The Free Press, Mankato, MN

Local News

August 15, 2013

Girls learn how to be leaders at new camp

YWCA hosts first Girls Inc. Leadership Camp

MANKATO — Oh, how the times have changed for young woman.

Members of Girls Clubs of America wrote a bill of rights in 1951, and on the list was the right to fulfill the “almighty job of homemaking and motherhood.” And Sheri Sander-Silva, associate director of the YWCA, absolutely thinks motherhood and homemaking are important options for young women, and so do the nine girls involved in this week's first Girls Inc. Leadership Camp in Mankato.

But the point is, in the 60 years since that list was created, those things became “options.” In 2001, the national program Girls Inc. updated that bill of rights, including this time the importance of “being themselves and resisting gender stereotypes.”

Now that Sander-Silva and camp facilitator Carmono Lane brought the Girls Inc. curriculum to Mankato, the girls ages 11 to 14 have had the opportunity in numerous ways to decide what rights they have, what stereotypes they still face, and what they can do as leaders to combat a variety of those issues.

The results are telling after just four days of camp, having begun Monday and wrapping up today. In creating their own bill of rights this week, one of Sander-Silva's favorites was: “Girls can do any job without being criticized.”

Delaina Ward, 11, seemed to embody that spirit. One of her favorite things to do is play football.

“I'm really working on being a leader,” she said, adding that the camp has taught her a variety of leadership styles and arenas to implement them — school, with friends, in her community and eventually the workplace.
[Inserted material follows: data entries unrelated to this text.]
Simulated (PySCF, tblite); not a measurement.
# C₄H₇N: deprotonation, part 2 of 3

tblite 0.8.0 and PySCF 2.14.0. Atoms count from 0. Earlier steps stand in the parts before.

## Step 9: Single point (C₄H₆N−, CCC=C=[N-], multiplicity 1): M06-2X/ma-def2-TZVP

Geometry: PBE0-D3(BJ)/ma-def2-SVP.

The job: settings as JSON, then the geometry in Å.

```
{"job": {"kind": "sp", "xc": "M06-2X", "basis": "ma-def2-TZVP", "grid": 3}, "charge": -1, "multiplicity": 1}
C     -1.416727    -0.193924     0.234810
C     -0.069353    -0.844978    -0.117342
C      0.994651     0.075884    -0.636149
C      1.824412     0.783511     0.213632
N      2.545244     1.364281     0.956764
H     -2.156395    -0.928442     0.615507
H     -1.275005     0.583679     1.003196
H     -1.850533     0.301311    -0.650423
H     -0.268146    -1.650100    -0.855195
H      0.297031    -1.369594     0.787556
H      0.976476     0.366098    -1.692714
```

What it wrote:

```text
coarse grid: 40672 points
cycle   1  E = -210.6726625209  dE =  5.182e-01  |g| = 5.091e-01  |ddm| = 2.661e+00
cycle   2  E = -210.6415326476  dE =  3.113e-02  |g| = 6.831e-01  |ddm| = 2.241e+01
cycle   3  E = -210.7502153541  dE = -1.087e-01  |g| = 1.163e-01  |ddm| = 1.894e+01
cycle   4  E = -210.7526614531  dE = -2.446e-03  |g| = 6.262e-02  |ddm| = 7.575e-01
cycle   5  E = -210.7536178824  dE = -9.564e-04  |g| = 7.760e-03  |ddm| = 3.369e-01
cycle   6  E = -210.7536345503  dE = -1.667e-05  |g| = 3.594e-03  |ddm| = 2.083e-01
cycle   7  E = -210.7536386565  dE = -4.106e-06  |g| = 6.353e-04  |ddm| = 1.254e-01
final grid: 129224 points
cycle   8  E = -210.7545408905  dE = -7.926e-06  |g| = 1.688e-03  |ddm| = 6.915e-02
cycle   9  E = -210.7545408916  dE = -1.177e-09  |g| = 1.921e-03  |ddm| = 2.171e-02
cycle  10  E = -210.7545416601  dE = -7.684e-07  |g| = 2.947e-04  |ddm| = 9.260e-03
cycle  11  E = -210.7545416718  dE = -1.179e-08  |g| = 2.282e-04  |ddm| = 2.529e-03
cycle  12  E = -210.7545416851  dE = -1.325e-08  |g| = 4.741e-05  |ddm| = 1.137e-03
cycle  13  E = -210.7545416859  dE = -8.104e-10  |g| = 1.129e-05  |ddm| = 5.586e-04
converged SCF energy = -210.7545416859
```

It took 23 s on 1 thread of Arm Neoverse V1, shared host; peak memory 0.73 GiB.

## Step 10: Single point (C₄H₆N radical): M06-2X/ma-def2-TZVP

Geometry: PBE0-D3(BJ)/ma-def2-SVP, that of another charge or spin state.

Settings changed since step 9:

“You can accomplish just about anything,” Delaina said of what she's learned through Girls Inc.

For the most part the girls met in the education room at Pathstone Living from 8 a.m. to noon each day. Sander-Silva and Lane used Girls Inc. Leadership and Community Action curriculum to help the girls recognize themselves as leaders, to better understand their rights and responsibilities, and to feel empowered to champion social change.